RISC-V still has to catch up to what ARM has in this respect. An unfortunately I see no focus on MCUs at all at the moment, not even a recognition that MCUs are different from MPUs.
Than you're not looking.
There is an Embedded ABI being worked on, with fewer volatile registers -- probably a0..a3 and t0..t1 instead of a0..a7 and t0..t6 for Linux, thus cutting down the number of registers that need to be saved on an interrupt to six (plus ra) instead of fifteen. Also, all registers from 16..31 become callee-save, making the ABI identical between rv32i and rv32e. This is being worked on by people in the embedded community.
There is the CLIC (Core Local Interrupt Controller), a backward-compatible enhancement that was *specifically* designed with the needs and inputs of the embedded community. I've already pointed you to this. It provides direct vectoring to C functions decorated with an attribute, plus with a very small amount of ROMable code that can be built into a processor it provides vectoring to *standard* ABI C functions along with features such as interrupt chaining (dispatching to the next handler without restoring and re-saving registers), late dispatch (if I higher priority interrupt comes in while registers are being saved), and similar latencies to those ARM cores provide.
SiFive has developed a small 2-stage pipeline processor core *specifically* for deeply embedded real-time applications. There is no branch prediction .. all taken branches take 2 cycles. Other suppliers such as Syntacore and PULPino have similar cores, for example the Zero RISCy in the new NXP chip. SiFive has also developed an extension for the 3-series and 5-series cores to disable branch prediction for embedded real-time tasks (and of course turning part of the the icache into instruction scratchpad).
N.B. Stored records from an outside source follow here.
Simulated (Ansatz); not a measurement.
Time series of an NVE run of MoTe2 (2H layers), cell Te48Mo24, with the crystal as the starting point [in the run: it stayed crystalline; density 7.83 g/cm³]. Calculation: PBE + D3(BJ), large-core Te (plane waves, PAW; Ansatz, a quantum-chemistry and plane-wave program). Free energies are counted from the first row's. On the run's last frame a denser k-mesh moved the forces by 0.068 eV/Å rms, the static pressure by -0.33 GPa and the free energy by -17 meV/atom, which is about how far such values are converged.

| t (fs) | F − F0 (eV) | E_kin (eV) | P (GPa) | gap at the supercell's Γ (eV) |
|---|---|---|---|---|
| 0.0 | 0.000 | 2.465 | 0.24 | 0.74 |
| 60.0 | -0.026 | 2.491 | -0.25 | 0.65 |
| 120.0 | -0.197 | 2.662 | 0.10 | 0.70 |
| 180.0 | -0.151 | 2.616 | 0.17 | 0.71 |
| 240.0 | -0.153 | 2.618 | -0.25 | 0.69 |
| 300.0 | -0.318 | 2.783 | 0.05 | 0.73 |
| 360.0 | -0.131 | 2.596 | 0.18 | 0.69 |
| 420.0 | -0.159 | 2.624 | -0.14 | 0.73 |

The Vector Extension working group had been bending over backwards to accommodate the wishes and needs of the embedded community and make the very lowest-end implementations simpler and better performing. As a simple example, the high-end people such as Esperano, Barcelona Supercomputer Centre, and Krste at SiFive wanted predicated-off vector lanes to be set to zero i.e. vadd dst,src1,src2 should not have to read dst. The embedded guys wanted the predicated-off vector lanes to be "left untouched". In this and in several other areas the design has been modified to better suit small embedded cores.
The Bit Manipulation Working Group is almost exclusively looking at things that primarily the embedded community want.
Claims that there is "no focus on MCUs at all at the moment, not even a recognition that MCUs are different from MPUs" is so far from the clearly obvious truth that it just about has to be trolling.